In theory this also means C++ should be better at avoiding copies than Rust, because Rust just kinda slops values around and hopes the copies will optimize out, while C++ semantically guarantees that values are constructed in place.

This is only in theory because the existence of implicit copy/conversion constructors means it’s actually incredibly easy to accidentally deep copy (clone) values all over the place, which is wildly more expensive than the shallow copies Rust is prone to. Anecdotally, I’ve found this means that Rust wins out when you’re not thinking terribly hard about copies and allocations, but Your Mileage May Vary.

#include <memory>

struct MyType {
    int x;
    std::unique_ptr<int> y;

    MyType():
        // All fields initialized here ""atomically""
        // Is this the most best way to set up a unique_ptr member? I don't care.
        x(3), y(std::make_unique<int>())
    {
        // `this` is full initialized here and can be used like normal
        // Although in this case we still have some work to do.
        *this->y = 5;
    }
};

§3.1.4 Swift Constructors

Swift uses Definite Initialization to force you to provide all the values for the fields before ending an initializer or calling methods on self. It’s neat!

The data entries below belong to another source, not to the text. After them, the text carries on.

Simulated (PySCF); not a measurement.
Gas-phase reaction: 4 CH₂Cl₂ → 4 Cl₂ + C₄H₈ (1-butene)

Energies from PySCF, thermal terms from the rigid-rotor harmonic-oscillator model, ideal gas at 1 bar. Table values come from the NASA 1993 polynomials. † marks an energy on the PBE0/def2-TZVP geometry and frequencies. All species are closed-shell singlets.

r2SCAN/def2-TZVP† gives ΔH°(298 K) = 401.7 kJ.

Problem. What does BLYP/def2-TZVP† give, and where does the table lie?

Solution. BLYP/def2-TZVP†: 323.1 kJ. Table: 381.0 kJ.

It’s proper DI too, you can conditionally assign fields and do whatever as long as things are Definitely Initialized by the end! Swift also has “convenience initializers” (AKA “delegating initializers”) to distinguish between initializers which really initialize the values, and those that just call into another initializer.

Interestingly, convenience initializers can call other convenience intializers – you just need to bottom out in a “designated” initializer that actually does the initialization. There is no checking for this, so you can actually just infinitely mutually recurse and blow the stack if you really want to! 💯

Although when class inheritance is involved you must specifically call a non-convenience (“designated”) initializer of the superclass. I don’t fully grok all the constraints here, because there’s a lot of weirdness going on around subclasses being able to override things and some really weird legacy Objective-C patterns.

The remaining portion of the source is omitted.